Conception Bay North students reach their Duke of Edinburgh goals
Ascension Collegiate’s special-needs students saw their hard work pay off last month as they made a trip to St. John’s to accept their Duke of Edinburgh awards.
Sonya Lee, the challenging-needs teacher at the Bay Roberts school, said the program, designed for youths aged 14-22, encourages development in four areas: skills, physical fitness, community service and camping.
Her 11 students take part in the COSTA aspect of the program - Challenging Our Students To Achieve - which focuses on special-needs students, who take part in activities around the school, including arts, physical fitness, and cafeteria and office tasks.
“It gives the students something to look forward to each year,” she said, pointing out that there are three levels of achievement: bronze, silver and gold, with increasing requirements at each successive level. “I look at it as almost equal to a high school graduation. Each year, there’s more requirements.”
Lee said a big thrill for the students is when they get to go in to St. John’s to receive their awards from the premier.
“ That’s a joy for many,” she said. The students received their awards Dec. 11, 2009. “It’s a very prestigious ceremony.... The premier, he is unbelievable with these children. A lot of times we see the premier in a very rigid role, where he’s the leader but you see a totally different... he’s unreal. He’s so compassionate towards these children. He’s not standoffish. They run at him, they jump up in his arms, they’re hugging him and kissing him, and he just embraces them all.”
Lee said she’d recommend the program to any schools, especially with special-needs units. “I’ve had several students go through the program. It just gives them a purpose. It gives me a purpose. And for the parents, a lot of these children that are in special needs, the bottom line is that they’re not going to actually achieve a high school graduation because of their disabilities and limitations, but for these parents, for them to be able to go in and see them presented with their awards, something that they accomplished, that means just as much to these parents and the teachers and the students as high school (graduation).”

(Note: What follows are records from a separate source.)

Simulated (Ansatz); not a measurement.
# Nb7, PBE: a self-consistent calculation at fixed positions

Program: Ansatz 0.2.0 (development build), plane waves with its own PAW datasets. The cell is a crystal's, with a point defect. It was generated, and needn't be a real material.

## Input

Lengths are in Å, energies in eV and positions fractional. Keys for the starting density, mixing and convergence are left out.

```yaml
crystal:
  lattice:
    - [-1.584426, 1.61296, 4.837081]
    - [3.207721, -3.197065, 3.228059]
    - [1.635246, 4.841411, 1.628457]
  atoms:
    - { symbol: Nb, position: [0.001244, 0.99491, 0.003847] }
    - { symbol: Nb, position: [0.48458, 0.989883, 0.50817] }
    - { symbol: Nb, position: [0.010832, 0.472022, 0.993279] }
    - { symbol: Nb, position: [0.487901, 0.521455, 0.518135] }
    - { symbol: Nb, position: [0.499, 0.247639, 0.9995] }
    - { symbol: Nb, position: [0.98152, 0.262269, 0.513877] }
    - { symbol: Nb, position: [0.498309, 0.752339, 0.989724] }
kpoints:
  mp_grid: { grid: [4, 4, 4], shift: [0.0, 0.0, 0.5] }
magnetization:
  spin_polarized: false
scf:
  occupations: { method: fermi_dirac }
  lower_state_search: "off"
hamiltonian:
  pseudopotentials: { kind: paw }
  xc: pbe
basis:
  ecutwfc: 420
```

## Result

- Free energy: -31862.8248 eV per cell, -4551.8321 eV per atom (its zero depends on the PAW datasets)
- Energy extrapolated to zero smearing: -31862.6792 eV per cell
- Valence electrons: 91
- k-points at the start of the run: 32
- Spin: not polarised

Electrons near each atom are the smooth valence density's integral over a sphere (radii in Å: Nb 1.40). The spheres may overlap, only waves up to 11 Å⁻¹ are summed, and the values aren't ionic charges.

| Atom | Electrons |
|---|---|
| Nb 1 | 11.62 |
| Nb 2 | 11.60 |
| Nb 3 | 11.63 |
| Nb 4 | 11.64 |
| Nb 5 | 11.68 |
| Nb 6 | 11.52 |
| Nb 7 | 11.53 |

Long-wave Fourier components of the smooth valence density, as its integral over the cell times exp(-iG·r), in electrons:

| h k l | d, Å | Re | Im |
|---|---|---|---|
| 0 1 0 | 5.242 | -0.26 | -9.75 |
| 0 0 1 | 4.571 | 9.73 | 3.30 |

Trudy Carlisle, the executive director of the Newfoundland chapter of the Duke of Edinburgh awards, said the COSTA program started 12 years ago with one school in the province, and 14 schools now participate, although students can participate on their own even if their school doesn’t have a program. “ We’re always looking ( for new schools),” she said. Carlisle said the premier’s presenting the awards to the students is a tradition unique to Newfoundland and Labrador.
“ We started that initiative with Premier (Brian) Tobin, and all successive premiers, regardless of political party, have always been very supportive of this initiative, and it’s kind of like a tradition now, that the premier presents the awards.
Last year Ascension students went to a Tim Hortons camp in Tatamagouche, N.S., with the tab picked up by Tim Hortons and the Duke of Edinburgh awards.
“It’s an awesome experience for some of these children,” she said. “For some of them it’s the first time that they’ve ever been across the island, and for some it’s the first time that they’ve ever been outside of Newfoundland, and it just broadens their knowledge, because some are very confined in their thinking. They live in the Bay Roberts area, and that’s pretty much what they know. And when you give them this experience, it’s just so worthwhile.”
Jonathan Dawe, Jonathan Gushue and Laura Vokey achieved the bronze level; Christopher Baldwin, Miranda Brown, Calvin Galway and Paul Milley earned silver level recognition; and Shane Dawson and Bradley Rose achieved the gold level for Ascension Collegiate. David Murray of Carbonear Collegiate also earned his gold level.
Jonathan Dawe, left, and his classmate Shawn Dawson put papers through a shredder at Ascension Collegiate in March as part of the COSTA branch of the Duke of Edinburgh awards.